We are using scoring data of last years fantasy season with the PPR (points per reception) format. One thing of note is that players are represented by their current team. The stats will show up for the team they are on for the upcoming year whether they moved via trade or free agency. We are going to work carefully with this data to try and make some meaningful analysis through visualizations. Also, players that are not currently on a team are represented by FA (Free Agent).
I was able to go out to the familiar website fantasy pros and scrape a data table off their website for 2019 fantasy data. Below I go through a step by step process of getting the data into my console. The first thing I did was make an entity to reference that would contain the web address. I went through a step of looking at the header to ensure that this was the data that I wanted to be working with. Then creating another entity to help with formatting I read the table into R. I then wanted to see how many tables had loaded and what their exact content would be. I created a blank data frame and then placed the table I desired into the data frame.

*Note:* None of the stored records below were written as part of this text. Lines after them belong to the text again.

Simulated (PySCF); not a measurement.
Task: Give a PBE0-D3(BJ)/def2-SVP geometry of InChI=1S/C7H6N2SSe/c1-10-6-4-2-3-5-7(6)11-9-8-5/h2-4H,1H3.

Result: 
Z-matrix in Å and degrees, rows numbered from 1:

Players <- "https://www.fantasypros.com/nfl/reports/leaders/ppr.php?year=2019&start=1&end=17"
Players %>%
read_html() %>%
html_nodes("h1") %>%
html_text()
## [1] "Fantasy Football Leaders (2019)"
url_1 <-
GET(Players)$content %>%
rawToChar() %>%
htmlParse()
test_tables <- readHTMLTable(url_1, stringsAsFactors = FALSE)
length(test_tables)
## [1] 1
head(test_tables[[1]])
## Rank Player Team Position Points Games Avg
## 1 1 Christian McCaffrey CAR RB 471.2 16 29.5
## 2 2 Lamar Jackson BAL QB 421.7 15 28.1
## 3 3 Michael Thomas NO WR 374.6 16 23.4
## 4 4 Dak Prescott DAL QB 348.9 16 21.8
## 5 5 Jameis Winston NO QB 335.2 16 21.0
## 6 6 Russell Wilson SEA QB 333.5 16 20.8
Fantasy <- data.frame(test_tables[[1]])
This data set is pretty clean overall. There are some observations missing some critical data however. Any observation without a player name or position is going to not be included because we cannot verify this data or properly use it in analysis. There is one outlier that contains the position S for safety. There are not enough instances of this to make any statistical claims so we are going to remove it. One other thing that I feel will help is changing variables like games, points, and average to numeric variables instead of characters. I feel that the creation of some dummy variables can be helpful for my analysis later. I am going to create a dummy variable for each conference (AFC, NFC) and also for each division within each conference (East, South, West, North). Hopefully this can allow us to do some more meaningful analysis with the fantasy data of players by grouping teams into conferences and divisions.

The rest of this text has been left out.